Date: Apr 08, 2016
Magazine:
WG&S April 2016

The global population of 7.3 billion is growing at an annual rate of 1.1 percent—approximately 75 million people every year.  According to the Food and Agricultural Organization (FAO), feeding a world population of 9.7 billion people in 2050 will require increasing overall food production by about 70 percent.  Key challenges to accomplishing this include land and water availability and the need for innovative and new technologies to address labor shortages, mitigate climate change and increase efficiencies.  What we don’t often hear, however, are the disturbing statistics related to food waste.

The National Geographic magazine published an article recently entitled, “How Ugly Fruits and Vegetables Can Help Solve World Hunger.”  This story covers food waste data and statistics and points out that while nearly 800 million people worldwide suffer from hunger, globally close to 2.9 trillion pounds of food is squandered annually − more than double the food necessary to feed those in need.

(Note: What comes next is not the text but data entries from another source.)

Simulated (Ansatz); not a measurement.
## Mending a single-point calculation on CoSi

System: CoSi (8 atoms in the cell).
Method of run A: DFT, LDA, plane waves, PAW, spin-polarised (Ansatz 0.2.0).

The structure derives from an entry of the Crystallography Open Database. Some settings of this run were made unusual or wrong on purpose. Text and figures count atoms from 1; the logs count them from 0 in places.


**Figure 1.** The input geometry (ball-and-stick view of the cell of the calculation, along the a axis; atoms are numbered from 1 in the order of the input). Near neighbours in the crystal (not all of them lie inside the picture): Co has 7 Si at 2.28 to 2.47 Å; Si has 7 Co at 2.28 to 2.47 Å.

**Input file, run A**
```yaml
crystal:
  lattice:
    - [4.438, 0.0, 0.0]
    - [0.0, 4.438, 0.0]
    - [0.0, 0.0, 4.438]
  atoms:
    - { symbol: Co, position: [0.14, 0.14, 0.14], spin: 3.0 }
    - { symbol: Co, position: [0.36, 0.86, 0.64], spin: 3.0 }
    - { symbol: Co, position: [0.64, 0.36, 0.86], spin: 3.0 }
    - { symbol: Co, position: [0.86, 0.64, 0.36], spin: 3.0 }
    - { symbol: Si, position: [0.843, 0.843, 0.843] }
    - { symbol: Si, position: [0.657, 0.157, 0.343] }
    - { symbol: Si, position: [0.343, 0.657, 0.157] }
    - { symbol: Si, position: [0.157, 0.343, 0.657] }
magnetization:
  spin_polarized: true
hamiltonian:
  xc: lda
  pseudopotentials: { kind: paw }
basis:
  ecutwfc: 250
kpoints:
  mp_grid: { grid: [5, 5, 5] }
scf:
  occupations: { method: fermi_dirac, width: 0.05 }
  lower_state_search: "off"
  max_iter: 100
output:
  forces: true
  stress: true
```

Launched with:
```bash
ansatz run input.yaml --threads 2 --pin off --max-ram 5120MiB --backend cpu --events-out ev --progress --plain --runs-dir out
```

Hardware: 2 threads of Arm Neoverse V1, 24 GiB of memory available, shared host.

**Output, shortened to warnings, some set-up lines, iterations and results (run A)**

In the United States, 40 percent of all the food produced is wasted—approximately $165 billion annually, according to a 2012 Natural Resources Defense Council report.  This is equivalent to 20 pounds per person per month—enough to fill 730 football stadiums per year.  These statistics on food waste present a staggering reality that should not be ignored.  Current food waste in the 21st century is a reality difficult to conceive considering the hunger of so many people and the challenges agriculture faces to produce more with less resources and inputs.

The term “food waste” may seem obvious to most of us, but what does it really mean?  The FAO defines food waste as the decrease of food from means other than consumption throughout the supply chain, from initial production down to final household consumption.  Approximately one-third of all food is spoiled or squandered before it is consumed.  Food waste represents waste of labor, water, energy, land and other inputs that went into producing that food, not to mention the release of methane, the second most prevalent greenhouse gas that is produced when this food ends up in our landfills.  While some food waste may be inevitable along our supply chain system, current numbers linked to food waste are concerning.  Reducing food waste sounds like a no-brainer, yet we all have different ideas about the problem and solutions.  So, considering the fresh produce supply chain from farm to fork, what are key current issues and potential solutions?

Farms and fresh produce processing facilities must adhere to quality standards required by government and customers (usually private standards are much more stringent than those established by the U.S. Department of Agriculture).  This greatly influences the amount of a crop that is not harvested, as well as finished product that does not make it to the marketplace.  According to an estimate by Feeding America, about six billion pounds of U.S. fruits and vegetables annually go unharvested or unsold primarily for aesthetic reasons.

Unfortunately, most of this leftover harvest or unsold finished produce is not donated; instead it is incorporated in the soil of harvested fields as crop residue or ends up in the landfill.  Fears of potential lawsuits have prevented some from donating food, but to this day, no lawsuits have been filed by beneficiaries of donated food.  In addition, the Federal Bill Emerson Good Samaritan Food Donation Act protects those who donate food in good faith.  However, what has been a bigger obstacle to donate food is the lack of economic incentives to encourage donations.  After all, harvesting leftover crops or shipping unsold finished produce with the purpose of donating is expensive and not sustainable.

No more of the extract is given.